In the span of five violent hours on August 29, 2005, Hurricane Katrina destroyed major Gulf Coast cities and flattened 150 miles of coastline. Yet those wind-torn hours represented only the first stage of the relentless triple tragedy that Katrina brought to the entire Gulf Coast, from Louisiana to Mississippi to Alabama.

First came the hurricane, one of the three strongest ever to make landfall in the United States -- 150-mile-per-hour winds, with gusts measuring more than 180 miles per hour ripping buildings to pieces.

Second, the storm-surge flooding, which submerged a half million homes, creating the largest domestic refugee crisis since the Civil War. Eighty percent of New Orleans was under water, as debris and sewage coursed through the streets, and whole towns in south-eastern Louisiana ceased to exist.

And third, the human tragedy of government mis-management, which proved as cruel as the natural disaster itself. Ray Nagin, the mayor of New Orleans, implemented an evacuation plan that favored the rich and healthy. Kathleen Blanco, governor of Louisiana, dithered in the most important aspect of her job: providing leadership in a time of fear and confusion. Michael C. Brown, the FEMA director, seemed more concerned with his sartorial splendor than the specter of death and horror that was taking New Orleans into its grip.

In The Great Deluge, bestselling author Douglas Brinkley, a New Orleans resident and professor of history at Tulane University, rips the story of Katrina apart and relates what the Category 3 hurricane was like from every point of view. The book finds the true heroes -- such as Coast Guard officer Jimmy Duckworth and hurricane jock Tony Zumbado.

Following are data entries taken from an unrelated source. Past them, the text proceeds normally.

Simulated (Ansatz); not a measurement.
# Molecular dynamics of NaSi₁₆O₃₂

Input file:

Throughout the book, Brinkley lets the Katrina survivors tell their own stories, masterly allowing them to record the nightmare that was Katrina. The Great Deluge investigates the failure of government at every level and breaks important new stories. Packed with interviews and original research, it traces the character flaws, inexperience, and ulterior motives that allowed the Katrina disaster to devastate the Gulf Coast.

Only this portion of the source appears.